550.S1 Washington/359

Memorandum by the Chairman of the American Delegation to the Disarmament Conference (Davis)29

The Italian Ambassador said that he had asked Mr. Marriner to arrange an interview for him in order to straighten out one or two points resulting from the conversation which Mr. Davis had had with Ambassador Grandi in London. He said that he wanted to assure Mr. Davis that there was absolutely no intention in the project of the Four Power Pact to indicate a united front against the United States or any other Powers, but that collaboration by the United States for the purposes of the Four Power Pact did not seem practicable in view of the fact that it was destined principally to assure the peace of Europe along the lines of Locarno and was intended to be within the framework of the pact.

Mr. Davis said that he feared Grandi must have misunderstood his remarks since he had given no impression that America felt that the project of the Four-Power Pact was aimed against it and certainly understood perfectly in so far as the political purposes of the Four Power Pact were concerned there was no possibility of American association. Mr. Davis continued by saying that possibly American public opinion might have been disturbed by the clause in the original draft of common action in colonial matters, which indicated possible common interests outside of the purely European sphere.

The Ambassador replied that this clause had been taken out after the very first draft and on looking at the second draft the Ambassador’s impression was confirmed.

The Ambassador then said that Mussolini wanted him to assure Mr. Davis that he (Mussolini) was going to take the first occasion to state [Page 404] publicly the fact that the Four Power project was not intended as a common front against any nation and was merely an effort to ensure peace along the lines of similar efforts which had been successful in calming disturbed conditions in Europe previously. The Ambassador said that if this could be done it was the hope of Mussolini that some word could be said in Washington indicating America’s interest in the purposes of the pact because he felt that any word from America would have a great effect with the Disarmament Conference which should reconvene on April 25th.

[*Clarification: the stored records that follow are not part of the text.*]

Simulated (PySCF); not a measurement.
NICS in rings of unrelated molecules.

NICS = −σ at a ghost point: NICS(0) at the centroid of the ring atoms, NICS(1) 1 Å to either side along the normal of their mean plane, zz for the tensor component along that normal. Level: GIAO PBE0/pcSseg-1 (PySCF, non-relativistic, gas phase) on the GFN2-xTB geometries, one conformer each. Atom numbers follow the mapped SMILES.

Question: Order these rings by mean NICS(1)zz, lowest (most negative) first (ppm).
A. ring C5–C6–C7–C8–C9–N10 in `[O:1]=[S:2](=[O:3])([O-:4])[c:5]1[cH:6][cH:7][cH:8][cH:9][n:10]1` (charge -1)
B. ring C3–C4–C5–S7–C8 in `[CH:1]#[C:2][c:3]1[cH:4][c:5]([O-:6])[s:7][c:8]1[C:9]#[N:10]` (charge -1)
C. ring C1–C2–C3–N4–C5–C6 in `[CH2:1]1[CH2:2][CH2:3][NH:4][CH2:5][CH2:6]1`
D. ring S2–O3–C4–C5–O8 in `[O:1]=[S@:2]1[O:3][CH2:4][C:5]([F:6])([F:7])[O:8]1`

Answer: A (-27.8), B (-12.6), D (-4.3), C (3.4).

Mr. Davis said that on this point the Ambassador had touched the center of the question; that America could associate itself with the Four Powers in efforts to promote disarmament, and if an agreement between them advanced these purposes, America was willing to sit down with them to discuss how far the result of the Four Power Agreement might be expected to bring about more rapid and more far reaching steps to disarmament.

The Ambassador felt that a statement of this kind in America at this time might be extremely helpful, as indicating the fact that there was no distrust of the purposes of the Four Power agreement, and that it was considered by the principal nations not included in its scope as giving hope for peace and promise of disarmament.

Mr. Davis said that he naturally could not commit himself on a question of this kind without mature reflection, but he was very glad to consider the Ambassador’s suggestions and hoped he would keep in touch with him.

N[orman] H. D[avis]
  1. Of a conversation with the Italian Ambassador (Pignatti) at the Hotel Bristol, Paris, April 11, 1933, 4:30 p.m.; James Theodore Marriner, Counselor of Embassy in France, was also present. The memorandum was transmitted to the Department by Mr. Davis under covering letter of April 13, 1933; received April 23.